Where the freehold title of multiple blocks in single estates has been sold to unscrupulous speculators without prior knowledge of qualifying leaseholders right of first refusal (RFR), in criminal breach of s 4, part 1, of the LTA 1987 (as amended by the Housing Act 1996), the majority qualifying leaseholders are entitled to force resale and purchase the freehold title “on like terms” to the original disposal and do so without time limit (that is where s5/s3A notice of entitlement has been ignored).
Thus, where the original disposal was made as a single estate, the subsequent RTM company can only be likewise, and any attempt by the now criminal freeholder to evade this and, thereafter, seek to sell title to the qualify leaseholders on each block separately is a criminal fraud.
As this illegal business has already taken place on a grand scale and continues unabated, it demands investigation.by the appropriate authority forthwith.
Simon
Very good point Alec. A housing Ombudsman should be brought in instead of the First Tier tribunal. The legal changes should be driven by the many leaseholders and best practice outside of England and Wales, not the few who profit from the present system. It is easy to envisage ineffectual tinkering around the edges. We need MPs and legislators to be bold enough to take on vested interests. Without being political, Labour would, not so sure about the Conservatives, although Peter Bottomley is doing a good job.
Nigel Shingler
How would a Housing Ombudsman be better than the First Tier Tribunal.

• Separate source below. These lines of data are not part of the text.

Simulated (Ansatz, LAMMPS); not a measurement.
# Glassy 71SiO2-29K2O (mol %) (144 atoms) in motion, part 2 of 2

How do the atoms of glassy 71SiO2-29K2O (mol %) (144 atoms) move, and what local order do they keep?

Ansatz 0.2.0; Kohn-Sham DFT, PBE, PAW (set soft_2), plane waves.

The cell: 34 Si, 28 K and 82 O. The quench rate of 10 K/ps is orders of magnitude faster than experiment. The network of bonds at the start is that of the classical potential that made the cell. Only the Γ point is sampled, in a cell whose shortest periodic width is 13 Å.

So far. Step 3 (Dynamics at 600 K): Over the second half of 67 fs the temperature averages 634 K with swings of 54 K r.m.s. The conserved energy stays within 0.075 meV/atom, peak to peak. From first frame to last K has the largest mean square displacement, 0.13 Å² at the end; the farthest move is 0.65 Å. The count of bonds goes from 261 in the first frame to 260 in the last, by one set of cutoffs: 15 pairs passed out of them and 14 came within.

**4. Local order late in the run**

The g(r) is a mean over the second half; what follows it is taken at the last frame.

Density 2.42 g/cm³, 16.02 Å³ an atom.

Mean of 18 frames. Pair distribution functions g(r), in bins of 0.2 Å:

I am a member of a public limited company,admittedly it is an RMC, but as a member I should receive the same rights as any other member of a public limited company.
Why then did Ombudsman Services Property decide I was entitled to receive the statutory accounts as filed at Companies House but because this did not include a Directors’ Report I was not entitled to receive one. The Investigating Officer went even further stating “We would note that it is the service charge accounts which
provide details of expenditure to which you contribute and these are provided to leaseholders when contributions towards service charge funds are requested.”
They totally ignored any rights as a member of a private limited company that I was entitled to. It would appear that Leaseholders even if they are double hatted as members/shareholders as well will be denied their rights.
Sarah Davies
With thanks to LKP and Michael and many others for their campaigning;
Could I request that if you have any opportunity to influence RTM reform, please could you consider asking for RTM reform to include the word HOUSE?
Sorry to shout the word house… but my colleagues and I feel that if “leasehold houses” were included in RTM, our suffering at the hands of really unscrupulous agents would have been substantially reduced over many years.
admin
This is a good point. It would be a means to escape ‘fleecehold’. Perhaps needs extending to freehold houses, too.
Joe
Most leaseholders are not experts in property law and the very idea of going to a first tier tribunal sends the shivers down most ordinary folk.
We need a Housing Ombudsman where professional and their expensive briefs don’t have more power and influence than the leaseholder
David McArthur
Joe, I take it you have never engaged with ombudsmen? What makes you believe that a government appointed ombudsman would be any different from a first tier tribunal? Naivety is alive and well and thriving.
The Law Commission recently held a get-together – invitees only, less than ten per cent of those present represented leaseholders. The overwhelming majority were those with freehold interests.
The Commission recently requested Barrister Justin Bates to join their team considering RTM. LKP report ” He (Justin Bates) has been named in Parliament on a number of occasions, and once amid an accusation of “legal torture” by Sir Peter Bottomley concerning a retirement site in Worthing”. They go on to say that Justin Bates acts for the most enthusiastic monetisers in the freehold game.
There is only one solution to leasehold, ABOLITION.
Dylan Morris
One of the worst aspects of RTM is that the RTM company cannot threaten forfeiture of the lease if service charges remain unpaid. We have RTM (been a disaster) and a leaseholder who hasn’t paid one penny yet in service charges. Yes solicitors can be instructed and a Court Judgement obtained but a leaseholder can simply ignore the CCJ especially if they already have a broken credit history and don’t give a damn. So service charge arrears can build up indefinitely and there’s nothing effectively the RTM company can do about it. Power to forfeit the lease needs to be available under any new RTM legislation.